Frank Bowling at Hauser & Wirth, NYC (Video)

Video walk-through of Frank Bowling at Hauser & Wirth (22nd street)

Installation view, Frank Bowling at Hauser & Wirth in NYC.
Installation view, Frank Bowling at Hauser & Wirth in NYC
Installation view, Frank Bowling at Hauser & Wirth in NYC
Installation view, Frank Bowling at Hauser & Wirth in NYC
Installation view, Frank Bowling at Hauser & Wirth in NYC

Frank Bowling at Hauser & Wirth in NYC (22nd St.)

May 31 – July 31, 2021

Images courtesy of Hauser & Wirth Gallery

Bowling’s transatlantic orientation reveals itself in a shift from his early engagement with expressive figuration and pop art, to an immersion in a uniquely poetic abstraction that continues to evolve even today. Visible in his work are the legacies of both the English landscape tradition and American abstract expressionism.

Developing in and between two cities over the course of decades, Bowling’s exploration of light, color, and geometry can be understood as profoundly influenced by the two great rivers of his life: he has maintained studios close to The Thames in London and the East River in New York, absorbing the brilliance of the rivers’ light into his vision.

Bowling would often begin a work in one city and finish it in the other, merging the atmospheres of both. In his own words, ‘I would just roll the lot up and move. And I knew that when I got to the other end, I could roll them out again and continue to work.’

Bowling’s restless innovation on the painted plane endures in his latest works. He continues to break ground through the use of thick impasto textures, acrylic gels, collage, stitched canvas, and metallic and pearlescent pigments. The complexities of his upbringing in Guyana and his constant journeying between London and New York have only served to activate the richness of the different influences of each location. His paintings are a celebration of a life lived in varying lights and colors.

In 1961, while attending the Royal College of Art, Bowling visited New York. It would be the first of frequent visits over the years, when he stayed and worked at the infamous Hotel Chelsea, the city’s unofficial clubhouse for artists, writers, poets, photographers, and musicians. Recognizing that New York City was the center of the art world, and the home base of an organized effort to achieve greater representation of Black artists in public institutions, Bowling felt compelled to migrate there.

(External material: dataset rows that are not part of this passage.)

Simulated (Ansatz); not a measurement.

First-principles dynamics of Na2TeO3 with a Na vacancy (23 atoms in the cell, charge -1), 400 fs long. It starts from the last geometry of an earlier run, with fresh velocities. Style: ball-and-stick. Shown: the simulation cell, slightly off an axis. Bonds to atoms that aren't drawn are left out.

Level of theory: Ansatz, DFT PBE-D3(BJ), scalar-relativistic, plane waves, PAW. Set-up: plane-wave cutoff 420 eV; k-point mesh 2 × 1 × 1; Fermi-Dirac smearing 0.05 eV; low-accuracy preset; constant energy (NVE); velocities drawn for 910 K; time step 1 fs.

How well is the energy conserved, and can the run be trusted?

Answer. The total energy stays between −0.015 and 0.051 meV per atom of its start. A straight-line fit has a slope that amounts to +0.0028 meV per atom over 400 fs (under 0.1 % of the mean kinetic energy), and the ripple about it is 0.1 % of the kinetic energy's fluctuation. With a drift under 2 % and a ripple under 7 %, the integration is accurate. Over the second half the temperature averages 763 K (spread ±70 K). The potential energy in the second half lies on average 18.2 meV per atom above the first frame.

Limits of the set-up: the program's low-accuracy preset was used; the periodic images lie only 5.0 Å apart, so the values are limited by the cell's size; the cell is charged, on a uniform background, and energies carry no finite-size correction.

In New York, Bowling befriended like-minded artists and was inspired to explore the medium of painting devoid of any figurative references, advancing his journey toward pure abstraction. The work of Jasper Johns, whose paintings with stenciled words and enigmatic images, made a significant impact upon Bowling in his search for new ways to experience and make art. As he says, ‘New York beckoned, and the toughness, competitive edge, and excitement drove me and my work to rise to new horizons’. Bowling’s position in New York was secured when he took a permanent studio on Broadway and was given a solo exhibition at the Whitney Museum of American Art in 1971.

Bowling moved to New York in 1966, a charged historical moment in which Black American artists were seeking commitment from the larger art world to the civil rights movement. Major museums were just beginning fledgling efforts to represent the richness of Black art and culture. As an active instigator of dialogue, Bowling addressed the critical invisibility of Black artists through a series of writings for Arts Magazine (1969 – 1972), making a significant contribution to intellectual discourse around Black art in America with essays on fellow artists Jack Whitten, Mel Edwards, and Al Loving.

In the summer of 1984, Bowling spent nine weeks as a resident artist-teacher at the renowned Skowhegan School of Art in Maine. It was here that he began to gather natural materials from the surrounding property, gluing them to the surface of his canvases and painting over them. In this magical rural setting, Bowling’s impressions of rivers, natural light, and terrain fused with his memories of classical English landscape painting. The effects can be seen in such works in the exhibition as ‘Armageddon’ (1984) and ‘Swissvisit I’ (1983).

It was Bowling’s constant movement between New York and London that led him to cut up canvases in order to transport them more easily; he would sometimes even attach a canvas to another work, with extra strips added to the cropped edges. In works such as ‘Jamsahibwall’ (1990), a seven-part work, this formal framing device extends into the painted ground area itself and demonstrates the pioneering spirit of Bowling’s approach to technique.

About the Artist

Over the course of six decades, Frank Bowling has relentlessly pursued a practice that boldly expands the possibilities and properties of paint. Ambitious in scale and scope, his dynamic engagement with the materiality of his chosen medium, and its evolution in the broad sweep of art history has resulted in paintings of unparalleled originality and power. Bowling has been hailed as one of the foremost British artists of his generation. Born in Guyana (then British Guiana) in 1934, he arrived in London in 1953, graduating from the Royal College of Art with the silver medal for painting in 1962.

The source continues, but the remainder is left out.